Marriage News Watch, 7/28/14

Lots of good news for marriage in the South today.  Matt Baume of the American Foundation for Equal Rights reports:





And Freedom to Marry reports on Friday's ruling in Pareto v. Ruvin:
Judge [Sarah] Zabel ordered the Miami-Dade County clerks to stop enforcing Florida's anti-marriage constitutional amendment, and for now, the ruling only applies to Miami-Dade County. The ruling does not require the state of Florida to respect the marriages of same-sex couples legally performed in other states.

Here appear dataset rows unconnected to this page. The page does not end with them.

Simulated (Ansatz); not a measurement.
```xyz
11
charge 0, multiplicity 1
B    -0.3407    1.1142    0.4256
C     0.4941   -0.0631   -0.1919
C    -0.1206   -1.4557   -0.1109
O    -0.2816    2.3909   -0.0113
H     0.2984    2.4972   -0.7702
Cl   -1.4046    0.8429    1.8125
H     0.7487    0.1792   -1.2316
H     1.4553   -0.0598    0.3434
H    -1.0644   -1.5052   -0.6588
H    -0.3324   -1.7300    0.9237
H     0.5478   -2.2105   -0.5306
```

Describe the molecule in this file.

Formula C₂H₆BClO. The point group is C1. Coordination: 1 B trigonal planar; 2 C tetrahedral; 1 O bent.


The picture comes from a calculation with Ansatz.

In her ruling, Judge Zabel writes:
The flood of cases that have come out since Windsor amply demonstrates this truth as not one court has found a same-sex marriage ban to be constitutional. As case after case has come out, unified in their well-reasoned constitutional condemnation of the deprivation of one class of person’s right to marry, the answer to the question of whether it is constitutionally permissible to deprive same-sex couples of the right to marry has become increasingly obvious: Of course it is not.

Preventing couples from marrying solely on the basis of their sexual orientation serves no governmental interest. It serves only to hurt, to discriminate, to deprive same-sex couples and their families of equal dignity, to label and treat them as second-class citizens, and to deem them unworthy of participation in one of the fundamental institutions of our society.
Full text of Judge Zabel's ruling here.


Update, 8:15 p.m.: 


Freedom to Marry reports:
Today, July 28, the 4th Circuit Court of Appeals in Richmond, VA ruled in favor of same-sex couples’ freedom to marry, upholding a marriage ruling out of Virginia from February.

The landmark ruling follows a similar ruling from the 10th Circuit Court of Appeals, which held that banning same-sex couples from marriage in Utah is unconstitutional. It is the 29th consecutive ruling in favor of marriage for same-sex couples in the past year. Read about all of the rulings here.

The decision reads:
We recognize that same-sex marriage makes some people deeply uncomfortable. However, inertia and apprehension are not legitimate bases for denying same-sex couples due process and equal protection of the laws. Civil marriage is one of the cornerstones of our way of life. It allows individuals to celebrate and publicly declare their intentions to form lifelong partnerships, which provide unparalleled intimacy, companionship, emotional support, and security. The choice of whether and whom to marry is an intensely personal decision that alters the course of an individual’s life. Denying same-sex couples this choice prohibits them from participating fully in our society, which is precisely the type of segregation that the Fourteenth Amendment cannot countenance.
Text of the ruling in Bostic v. Schaefer here; the ruling is stayed pending appeal.

And in a further development, North Carolina's attorney General announced this afternoon that he will no longer defend his state's same-sex marriage ban.